But what about wisdom. The two oldest candidates did promote what they believed from a lifetime of experience, but would we call wisdom? All the candidates show abilities needed to be politicians, which involve long scheduled days with tremendous amount of social interaction. That is impressive. I’m 72, and I couldn’t do what either the 78- or 81-year-olds do. Just a few days of political campaigning would kill me. However, I’ve got to assume, that the younger candidates have an easier time with those long days on the campaign trail.

But back to me and you. I was reading an article in the New York Times the other day about how memory loss isn’t the only sign of onset dementia. It said having trouble doing your finances, sleeping poorly, going through personality changes, having trouble driving, and losing the ability to smell are other signs that your brain isn’t firing on all cylinders.

This made me to ask myself: Is there anything I can do better now than when I was younger? Well, maybe writing essays. Okay, I’m having trouble thinking of other things. I feel I’m a better reader. And since I started playing the games on the New York Times games app every day I’ve gotten better at Wordle, Connections, Mini Crossword and Sudoku. I should admit I might have reached a plateau with all of those games.

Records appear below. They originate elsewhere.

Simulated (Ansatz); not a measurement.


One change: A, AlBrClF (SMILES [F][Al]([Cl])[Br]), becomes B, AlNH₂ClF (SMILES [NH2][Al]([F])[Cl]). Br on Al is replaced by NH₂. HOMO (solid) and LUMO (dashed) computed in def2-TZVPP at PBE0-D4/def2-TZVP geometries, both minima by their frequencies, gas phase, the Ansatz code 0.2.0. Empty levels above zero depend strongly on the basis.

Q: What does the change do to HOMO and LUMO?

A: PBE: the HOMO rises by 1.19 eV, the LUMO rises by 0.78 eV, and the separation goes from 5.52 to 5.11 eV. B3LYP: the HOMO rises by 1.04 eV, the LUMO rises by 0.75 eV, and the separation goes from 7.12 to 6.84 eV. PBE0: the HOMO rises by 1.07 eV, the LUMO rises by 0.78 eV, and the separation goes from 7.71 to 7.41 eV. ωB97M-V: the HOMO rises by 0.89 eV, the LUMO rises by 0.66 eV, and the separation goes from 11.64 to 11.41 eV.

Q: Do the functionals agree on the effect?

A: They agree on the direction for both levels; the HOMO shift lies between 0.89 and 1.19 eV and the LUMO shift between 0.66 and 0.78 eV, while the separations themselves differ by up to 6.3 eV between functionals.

My guess is over weeks and months I figured out how to apply all my existing abilities with those games and reached a certain level of proficiency. That felt like I was improving, which is a good feeling when you’re 72. However, I noticed that although I can finish every Sudoku game in a matter of minutes on the easy level, I have never been able to finish any game at the medium level.

When I discovered that, I’ve switched from playing the easy mode every day to the medium mode. I eventually sensed that my innate abilities let me discover several methods of solving the easy level Sudoku puzzles, but I never had the abilities that involve the more complex methods of solving the medium level puzzles. The challenge I gave myself was to studying Sudoku tutorials and learn those methods. I’ve tried for the past week, but so far, I’ve failed. I sense there are methods I could apply, and I almost grasp a couple of them when studying the tutorials, but when I try to apply in a daily game, I forget what they were.

So far, I don’t think I’m having problems with the five non-memory issues the New York Times identified that were early signs of dementia. But would I recognize a decline in those areas if I did?

I avoid driving at night or on freeways. I can do it, but it causes anxiety. One thing I do now that I’m older is avoid anxiety. So, should I check that box? I do fine with my finances, but I just do what’s required, I don’t try to improve my situation. I have weird sleeping habits because of problems with frequent peeing, but I feel like I’ve adapted and don’t feel sleep deprived. I think I still smell things simply fine. I can smell the cat shit several rooms away when a cat poops in their box. Does that give me a passing score? And I think I’ve gone through some personality changes, but I assume they were due to adapting to being retired.

I feel I’m pushing myself harder and I’m more disciplined than when I was younger. However, I know I can’t do what I used to do and have little stamina.

Overall, I’d say I have far less abilities than when I was younger, but I feel better adapted to being old than I did at being young. I still feel like I’m honing the abilities I care about, even though I’ve giving up on everything else.

Is getting old just streamlining our abilities to do more with less?